Still the fourth quarter revenue numbers mark the first increase for AOL in four consecutive quarters.
“AOL took a large step forward in Q4 and I am very pleased with the way we ended the year,” said AOL Chief Executive Tim Armstrong in the release. “Our Q4 results highlight AOL’s ability to methodically improve our consumer offering and financial performance”
Over the past few years, AOL has attempted to shift away from its roots as a dial-up Internet service provider in favor of growing its media and advertising business. However, some of the company’s biggest investors have previously expressed concern over AOL’s media business, due in part to poor profit returns on acquisitions, like the $25 million purchase of TechCrunch and the $315 million purchase of The Huffington Post. The company has also suffered from a number of top-level talent losses this year.
AOL attributes its ad revenue gains to increased display revenue from Patch, the company’s local news blog initiative, which investors accused of being a waste of time and money. On the call, Armstrong stated that the number of local “patches” that earned over $2,000 in monthly revenue went from 33 in Q1 to 401 in Q4. That’s still not a huge percentage of overall revenue, but at the very least the company is reporting growth.

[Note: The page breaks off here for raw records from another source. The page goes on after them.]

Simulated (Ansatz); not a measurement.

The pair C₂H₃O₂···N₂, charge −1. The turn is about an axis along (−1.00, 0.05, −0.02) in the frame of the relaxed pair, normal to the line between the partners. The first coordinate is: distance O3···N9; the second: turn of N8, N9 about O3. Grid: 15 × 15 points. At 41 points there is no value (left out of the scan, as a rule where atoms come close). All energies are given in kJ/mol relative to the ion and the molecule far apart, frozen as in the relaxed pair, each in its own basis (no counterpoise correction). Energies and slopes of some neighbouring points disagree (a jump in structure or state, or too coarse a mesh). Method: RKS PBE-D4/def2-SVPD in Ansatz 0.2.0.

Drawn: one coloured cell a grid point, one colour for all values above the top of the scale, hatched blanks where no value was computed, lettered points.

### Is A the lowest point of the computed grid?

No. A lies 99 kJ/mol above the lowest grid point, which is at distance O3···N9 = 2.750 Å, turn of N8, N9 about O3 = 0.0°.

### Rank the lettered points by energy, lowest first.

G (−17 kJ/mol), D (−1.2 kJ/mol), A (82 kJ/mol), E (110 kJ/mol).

“Patch is a highly scrutinized investment by our management team and our board, but Patch is not a pet project,” Armstrong said. “Patch is a business that meets deep consumer and advertiser needs.”
Fourth quarter 2011 highlights:
- AOL grew global advertising revenue by 10 percent — its third consecutive quarter of year-over-year growth.
- Total revenue decline was its lowest rate of revenue decline in 5 years.
- 15 percent growth in global display revenue — AOL’s fourth consecutive quarter of year-over-year growth.
- AOL reported the lowest rate of search and contextual revenue decline in approximately 3 years, due in large part to growth in search revenue on AOL.com.
- Dial up subscription revenue declined 18 percent (lowest rate of decline in five years), with a monthly average churn of 2.2 percent year-over-year.
- AOL’s Adjusted OIBDA expensess, excluding Traffic Acquisition Costs (TAC) and an $8.5 million legal settlement were $360.4 million, down from $391.3 million and $368.0 million in Q2 and Q3 2011, respectively.
- AOL’s operating income and Adjusted OIBDA grew $46.2 million and $37.4 million sequentially. Both declined year-over-year due to lower total revenue, strategic investments and an $8.5 million legal settlement. Net income declines year-over-year also reflect the gain on sale of AOL’s investment in Brightcove in Q4 2010.